Financial Newsletter Sunshine Coast
Welcome to Unique Financial Partnerships, keeping you up to date with all financial planning, self managed superannuation funds, tax minimisation, life insurance, on the Sunshine Coast and around Australia.
The information in this newsletter is current at the time of printing. Contact us for updates.
With this in mind, let's take a closer look at what has been happening on these fronts recently, and consider what impacts this might have on your own financial strategy.
The sharemarket rollercoaster
It was August last year when the impact of the US housing crisis and related credit market shakeout began to be felt, and ever since that time the world's sharemarkets have endured what can only be described as a rollercoaster ride. Australia's index seemed to overcome the initial credit market impact and finished the year almost 12% higher. Then in January we saw the biggest one-day fall for several decades - 7.1% on January 22nd - and by the end of the month, the gains of 2007 had been wiped out.
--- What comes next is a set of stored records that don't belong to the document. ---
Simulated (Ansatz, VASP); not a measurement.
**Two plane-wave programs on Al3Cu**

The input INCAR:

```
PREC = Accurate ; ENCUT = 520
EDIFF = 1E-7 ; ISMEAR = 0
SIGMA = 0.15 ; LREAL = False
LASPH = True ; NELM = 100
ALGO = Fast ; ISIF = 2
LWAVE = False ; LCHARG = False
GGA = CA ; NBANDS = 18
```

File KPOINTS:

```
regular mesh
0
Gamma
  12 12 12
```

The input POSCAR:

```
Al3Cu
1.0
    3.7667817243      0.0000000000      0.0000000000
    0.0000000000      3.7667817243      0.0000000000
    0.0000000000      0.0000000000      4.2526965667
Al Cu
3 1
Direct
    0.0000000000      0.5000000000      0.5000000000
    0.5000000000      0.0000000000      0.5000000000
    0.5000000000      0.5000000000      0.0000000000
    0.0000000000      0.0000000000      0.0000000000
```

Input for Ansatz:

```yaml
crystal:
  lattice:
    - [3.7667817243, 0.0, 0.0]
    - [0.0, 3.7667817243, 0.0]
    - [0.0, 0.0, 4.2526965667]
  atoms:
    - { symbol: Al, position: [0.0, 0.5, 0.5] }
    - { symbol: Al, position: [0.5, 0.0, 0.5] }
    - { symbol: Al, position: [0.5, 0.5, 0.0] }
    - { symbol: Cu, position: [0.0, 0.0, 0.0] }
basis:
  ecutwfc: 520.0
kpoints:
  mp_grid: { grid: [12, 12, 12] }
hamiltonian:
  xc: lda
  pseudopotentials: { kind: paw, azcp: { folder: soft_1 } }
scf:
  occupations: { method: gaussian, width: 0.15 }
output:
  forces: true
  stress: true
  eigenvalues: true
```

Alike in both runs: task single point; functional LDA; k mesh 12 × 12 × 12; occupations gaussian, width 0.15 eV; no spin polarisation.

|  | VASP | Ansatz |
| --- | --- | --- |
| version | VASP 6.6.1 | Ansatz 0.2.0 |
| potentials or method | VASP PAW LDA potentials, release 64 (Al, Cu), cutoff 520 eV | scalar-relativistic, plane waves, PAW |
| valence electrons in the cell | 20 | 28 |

But whether this represents a loss to you as an investor, or merely a reduction in some of your recent gains, depends on your own investment history. Figure 1 below shows that investors who have held a portfolio that matches the market for the past five years have achieved a total return of 99% on their investment, or about 15% per annum. Over three years, the return has averaged 11% per annum. The clear message here is that having patience and keeping to your medium-to-long-term strategy when investing in shares is perhaps more important than ever.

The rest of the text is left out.